Millions of homeowners found themselves in a difficult predicament after the U.S. housing bubble burst in 2006. As inventories soared nationwide, home prices plummeted. Many new homeowners saw the value of their homes drop below the balance of their mortgages, or nearly so. Later, these same homeowners were prevented from taking advantage of lower interest rates through refinancing, since banks traditionally require a loan-to-value ratio (LTV) of 80% or less to qualify for refinancing without private mortgage insurance (PMI). Take for example a house that was purchased for $160,000 but is now worth $100,000 due to the market decline. Further, assume the homeowner owes $120,000 on the mortgage. In this scenario, the loan-to-value ratio would be 120%, and if the homeowner chose to refinance, he would also have to pay for private mortgage insurance. If the homeowner was not already paying for PMI, the added cost could nullify much of the benefit of refinancing, so the homeowner could be effectively prohibited from refinancing.
The Home Affordable Refinance Program (HARP) was created by the Federal Housing Finance Agency in March 2009 to allow those with a loan-to-value ratio exceeding 80% to refinance without also paying for mortgage insurance. Originally, only those with an LTV of 105% could qualify. Later that same year, the program was expanded to include those with an LTV up to 125%. This meant that if someone owed $125,000 on a property that is currently worth $100,000, he would still be able to refinance and lock in a lower interest rate. In December 2011, the rule was changed yet again, creating what is referred to as “HARP 2.0”; there would no longer be any limit on negative equity for mortgages up to 30 years – so even those owing more than 125% of their home value could refinance without PMI. Also, the program was expanded to accept homeowners with PMI on their loan. Finally, any new mortgage lender was guaranteed not to be held responsible for fraud committed on the original loan. This greatly expanded the willingness of lenders to participate in the program.
Certain criteria must be met to qualify for HARP. While there may be additional criteria imposed by the mortgage servicer, the government requirements are as follows:
- The mortgage must be owned or guaranteed by Freddie Mac or Fannie Mae. Many homeowners are unaware that their mortgages are linked to one of these organizations, since neither Freddie Mac nor Fannie Mae deals directly with the public.
- The mortgage must have been acquired by Freddie Mac or Fannie Mae on or before May 31, 2009.
- The homeowner must not have a previous HARP refinance of the mortgage, unless it is a Fannie Mae loan that was refinanced under HARP during March-May 2009.
- The homeowner must be current on their mortgage payments, with no (30-day) late payments in the last six months and no more than one late payment in the last twelve months.

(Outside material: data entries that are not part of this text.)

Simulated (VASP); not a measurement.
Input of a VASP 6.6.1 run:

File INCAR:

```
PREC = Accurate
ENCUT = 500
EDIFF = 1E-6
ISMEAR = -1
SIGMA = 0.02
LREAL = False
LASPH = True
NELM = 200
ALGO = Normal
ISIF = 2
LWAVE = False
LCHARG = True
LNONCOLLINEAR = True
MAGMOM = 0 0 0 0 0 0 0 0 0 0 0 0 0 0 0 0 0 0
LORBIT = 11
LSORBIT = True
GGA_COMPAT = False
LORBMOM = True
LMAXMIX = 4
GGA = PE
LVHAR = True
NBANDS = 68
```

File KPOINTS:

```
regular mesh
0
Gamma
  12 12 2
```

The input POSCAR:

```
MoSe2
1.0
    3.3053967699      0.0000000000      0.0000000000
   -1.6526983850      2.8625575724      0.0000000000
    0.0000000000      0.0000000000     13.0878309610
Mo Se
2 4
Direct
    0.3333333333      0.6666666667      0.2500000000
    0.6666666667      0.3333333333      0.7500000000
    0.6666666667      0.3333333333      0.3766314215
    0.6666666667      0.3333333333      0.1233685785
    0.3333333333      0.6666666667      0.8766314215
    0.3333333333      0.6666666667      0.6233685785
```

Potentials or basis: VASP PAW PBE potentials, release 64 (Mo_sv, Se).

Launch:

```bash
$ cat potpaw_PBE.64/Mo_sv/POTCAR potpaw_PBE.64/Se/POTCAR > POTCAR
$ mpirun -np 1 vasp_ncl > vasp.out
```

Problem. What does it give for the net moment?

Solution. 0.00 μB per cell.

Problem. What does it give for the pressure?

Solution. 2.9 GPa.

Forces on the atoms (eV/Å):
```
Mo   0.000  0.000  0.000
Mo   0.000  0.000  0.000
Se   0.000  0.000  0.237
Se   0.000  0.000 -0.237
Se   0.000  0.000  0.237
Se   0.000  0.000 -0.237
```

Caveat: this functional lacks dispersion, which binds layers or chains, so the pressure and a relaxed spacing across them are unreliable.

- The current loan-to-value ratio (LTV) of the property must be greater than 80%.
- The homeowner must benefit from the loan by either lower monthly payments or movement to a more stable product (such as going from an adjustable-rate mortgage (ARM) to a fixed-rate mortgage).
HARP 2.0 and PMI
Many people who purchased their home with a down payment of less than 20% of the purchase price were required to have private mortgage insurance (PMI). This is common practice with Freddie Mac or Fannie Mae loans. Having PMI attached to a loan made that loan easier to sell on the Wall Street secondary market as a “whole loan”. PMI hedged the risk brought by the high loan-to-value ratio by offering insurance against foreclosure for whomever owned the “whole loan”.
Although HARP 2.0 allows homeowners with PMI to apply through the Making Home Affordable Refinance Program, many homeowners have faced difficulty refinancing with their original lender. HARP requires the new loan to provide the same level of mortgage insurance coverage as the original loan. This can be difficult and time-consuming, especially in the case of lender-paid private mortgage insurance (LPMI). As a result, many lenders are reluctant to refinance a PMI mortgage.
Fortunately, HARP 2.0 enables homeowners to go to any lender to refinance, so the mortgage holder is not stymied if the original bank is unwilling to pursue a HARP refinance.